In this example, the root directory begins at cluster 2, which is learned from the Volume ID. The number at position 2 in the FAT has a 9, so the second cluster is #9. Likewise, clusters A, B, and 11 hold the remainder of the root directory. The number at position 11 has 0xFFFFFFFF which indicates that this is the last cluster of the root directory. In practice, your code may not even attempt to read position 11 because the an end-of-directory marker (first of 32 bytes is zero) would be found. Likewise, a filesystem with a small root directory might fit entirely into one cluster, and the FAT could not be needed at all to read such a directory. But if you reach the end of the 32 byte entries within the first cluster without finding the end-of-directory marker, then the FAT must be used to find the remaining clusters.

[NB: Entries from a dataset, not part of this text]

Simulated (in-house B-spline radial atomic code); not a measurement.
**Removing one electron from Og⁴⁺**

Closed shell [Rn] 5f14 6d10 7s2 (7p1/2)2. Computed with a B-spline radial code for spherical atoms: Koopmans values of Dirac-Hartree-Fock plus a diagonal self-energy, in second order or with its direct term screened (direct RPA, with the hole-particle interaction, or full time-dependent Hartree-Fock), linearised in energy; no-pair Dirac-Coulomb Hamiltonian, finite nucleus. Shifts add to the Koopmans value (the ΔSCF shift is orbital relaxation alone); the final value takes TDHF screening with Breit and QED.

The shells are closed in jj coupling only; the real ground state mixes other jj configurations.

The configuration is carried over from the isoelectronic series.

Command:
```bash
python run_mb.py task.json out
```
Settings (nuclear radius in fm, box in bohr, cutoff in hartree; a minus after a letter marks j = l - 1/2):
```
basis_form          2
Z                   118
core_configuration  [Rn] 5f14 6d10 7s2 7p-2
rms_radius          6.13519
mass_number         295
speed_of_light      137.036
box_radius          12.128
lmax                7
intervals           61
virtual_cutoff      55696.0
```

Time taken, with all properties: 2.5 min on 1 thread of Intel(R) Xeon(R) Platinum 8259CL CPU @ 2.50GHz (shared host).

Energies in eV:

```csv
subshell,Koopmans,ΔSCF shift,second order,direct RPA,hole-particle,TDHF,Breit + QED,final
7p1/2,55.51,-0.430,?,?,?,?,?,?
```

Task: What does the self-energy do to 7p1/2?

Similarly, three files are shown. In each case, the FAT gives no indication of which cluster is the first... that must be extracted from the directory, and then the FAT is used to access subsequent clusters of the file. The number of clusters allocated to the file should always be enough to hold the number of bytes specified by the size field in the directory. A portion of the last cluster will be unused, except in the rare case where the file's size is an exact multiple of the cluster size. Files that are zero length do not have any clusters allocated to them, and the cluster number in the directory should be zero. Files that fit into just one cluster will have only the "FFFFFFFF" end of file marker in the FAT at their cluster position.

Shortcut Hint: One approach to the simplest possible code is to keep the root directory very small (few files, only 8.3 filenames), avoid subdirectories, and run the "defrag" program on a PC. That way, the root directory is found in just one cluster and every file occupies only consecutive clusters. Though this approach is very limiting, it means you can read files without using the FAT at all.

According to Microsoft's spec, the cluster numbers are really only 28 bits and the upper 4 bits of a cluster are "reserved". You should clear those top for bits to zeros before depending on a cluster number. Also, the end-of-file number is actually anything equal to or greater than 0xFFFFFFF8, but in practive 0xFFFFFFFF is always written. Zeros in the FAT mark clusters that are free space. Also, please remember that the cluster numbers are stored with their least significant byte first (Figure 7 shows them human-readable formatted, but they are actually stored LSB first).

The good news for a firmware designer working with limited resources is that FAT is really very simple. However, FAT's simplicity is also its weakness as a general purpose file system for high performance computing. For example, to append data to a file, the operating system must traverse the entire cluster chain. Seeking to random places within a file also requires many reads within the FAT. For the sake of comparison, unix filesystems use a tree-like structure, where a cluster (also called a "block") has either a list of blocks (often called "inode" in unix terminology), or a list of other inodes which in turn point to blocks. In this manner, the location on disk of any block can be found by reading 1, 2, or 3 (for huge files) inodes. The other weakness of FAT, which is mitigated by caching, is that it is physically located near the "beginning" of the disk, rather than physically distributed. Unix inode-based filesystems scatter the inode blocks evenly among the data blocks, and attempt to describe the location of data using nearby inode blocks.

Directories and Long Filenames In Detail

TODO: write this section someday.... the basic idea is that a bunch of 32-byte entries preceeding the normal one are used to hold the long name that corresponds to that normal directory record.

Where's the Free Code ???

At this time, I do not have a free general-purpose FAT32 code library for you to easily drop into your project.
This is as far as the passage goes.